Given the context of the extraordinary events which unfolded across the Arab world in 2011, the Members of the Council segmented many of the region’s economic issues into subsets of short and long term challenges. The New Model for Economic Governance, developed by the Council at the Summit on the Global Agenda in Abu Dhabi on 10-11 October 2011 was a significant framework for approaching the many challenges and subtopics at hand.

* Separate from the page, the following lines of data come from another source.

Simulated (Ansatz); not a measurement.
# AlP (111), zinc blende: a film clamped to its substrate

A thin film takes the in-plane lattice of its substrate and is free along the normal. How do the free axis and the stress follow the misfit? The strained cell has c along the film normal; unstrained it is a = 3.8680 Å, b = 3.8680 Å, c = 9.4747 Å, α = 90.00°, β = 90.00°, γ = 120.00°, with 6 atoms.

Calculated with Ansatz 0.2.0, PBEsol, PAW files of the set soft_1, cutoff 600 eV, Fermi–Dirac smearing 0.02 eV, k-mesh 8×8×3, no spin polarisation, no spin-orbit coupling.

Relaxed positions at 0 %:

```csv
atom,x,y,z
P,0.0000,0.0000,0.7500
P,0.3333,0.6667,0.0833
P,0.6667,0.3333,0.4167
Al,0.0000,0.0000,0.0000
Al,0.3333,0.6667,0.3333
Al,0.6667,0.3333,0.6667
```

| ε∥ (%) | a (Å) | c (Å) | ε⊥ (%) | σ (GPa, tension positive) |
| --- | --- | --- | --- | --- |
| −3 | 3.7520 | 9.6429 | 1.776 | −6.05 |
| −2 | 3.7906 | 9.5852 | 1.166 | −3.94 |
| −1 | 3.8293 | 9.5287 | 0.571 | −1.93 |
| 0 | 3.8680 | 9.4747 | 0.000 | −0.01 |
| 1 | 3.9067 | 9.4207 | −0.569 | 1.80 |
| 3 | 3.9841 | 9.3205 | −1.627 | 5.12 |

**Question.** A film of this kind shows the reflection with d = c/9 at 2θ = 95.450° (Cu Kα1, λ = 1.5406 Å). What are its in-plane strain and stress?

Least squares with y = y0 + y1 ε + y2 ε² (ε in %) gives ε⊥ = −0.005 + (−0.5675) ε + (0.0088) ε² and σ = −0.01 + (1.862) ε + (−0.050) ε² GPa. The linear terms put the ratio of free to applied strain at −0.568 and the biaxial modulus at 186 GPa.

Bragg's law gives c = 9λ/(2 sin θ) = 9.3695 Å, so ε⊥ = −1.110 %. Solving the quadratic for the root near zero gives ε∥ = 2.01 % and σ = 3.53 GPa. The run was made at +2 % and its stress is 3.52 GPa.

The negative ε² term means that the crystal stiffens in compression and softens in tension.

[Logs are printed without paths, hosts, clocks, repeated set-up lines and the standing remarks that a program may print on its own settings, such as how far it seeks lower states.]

The summit in Abu Dhabi provided Council Members with the opportunity to determine the Council’s purpose and direction and it was also the first time that Council Members met in person and were able to form a working relationship. This relationship was further developed a few weeks later at the Special Meeting on Economic Growth and Job Creation in the Arab World at the Dead Sea in Jordan on 21-23 October 2011. These events provided the Council with platforms to establish excellent collaboration between Members of the Council itself as well as with the World Economic Forum’s regional and global community.

At these events, the Council Members worked together to generate original insight, and also took full advantage of these unparalleled venues to disseminate these insights in public and private sessions across the Network of Global Agenda Councils and with Forum Members and constituents.

The two-day working meeting in Abu Dhabi was also an important milestone for building community among the Council’s membership. The meeting itself was divided into three primary sessions, the first for brainstorming the general issues facing the Arab world and then prioritizing them for the practical work of the Council. The second session was utilized to compare the work of the Council with the work of other Global Agenda Councils and for determining how to incorporate some of their experiences. The third session was dedicated to laying out an action plan for the Council in the year ahead. This plan focused in great part on providing tangible solutions for the disenfranchisement and alienation experienced by the Arab population at large, and the youth population in particular.

As a result of the meeting in Abu Dhabi, Members of the Council came together and concluded that the Arab world will face significant economic challenges going forward, with persistent deficiencies in terms of leadership and good governance. This crisis is not limited to the public sphere; it also permeates the private sphere. In their deliberations Council Members agreed that the problem lies in the structures and systems in place that allow for misguided leadership. There is a lack of strong institutional guarantees for sound governance, and this issue has had an impact on a variety of avenues, from economic stability to social cohesion throughout the years.

 Early conclusions based on developments of 2011-2012

  • The former top down governance model, whereby centralized authority usurped individualism and inclusive society, has proven ineffective in many examples across the region.
  • The new model beginning to spread across the region is grounded in a bottom up approach to decision making, and based on the imperative for more transparent and effective institutions which will facilitate consensus building.
  • The new model will necessarily require structures which can meet the aspirations of civil society, support the development of a stable middle class and promote good and accountable governance within the private sector

The development of a stable society with accountable leadership will require those in power today to cede certain privileges in the short term to make room for long-term success. This was an issue that the Council Members began discussing with stakeholders in the wider community on numerous levels, at the Dead Sea in Jordan and then again later at the World Economic Forum Annual Meeting in Davos 25-29 January 2012. Council Members synthesized their insights and concluded that there were six key factors required to support a more stable and prosperous Arab world. These factors are as follows and map on to the The New Model for Economic Governance, which was developed and formalized in Abu Dhabi.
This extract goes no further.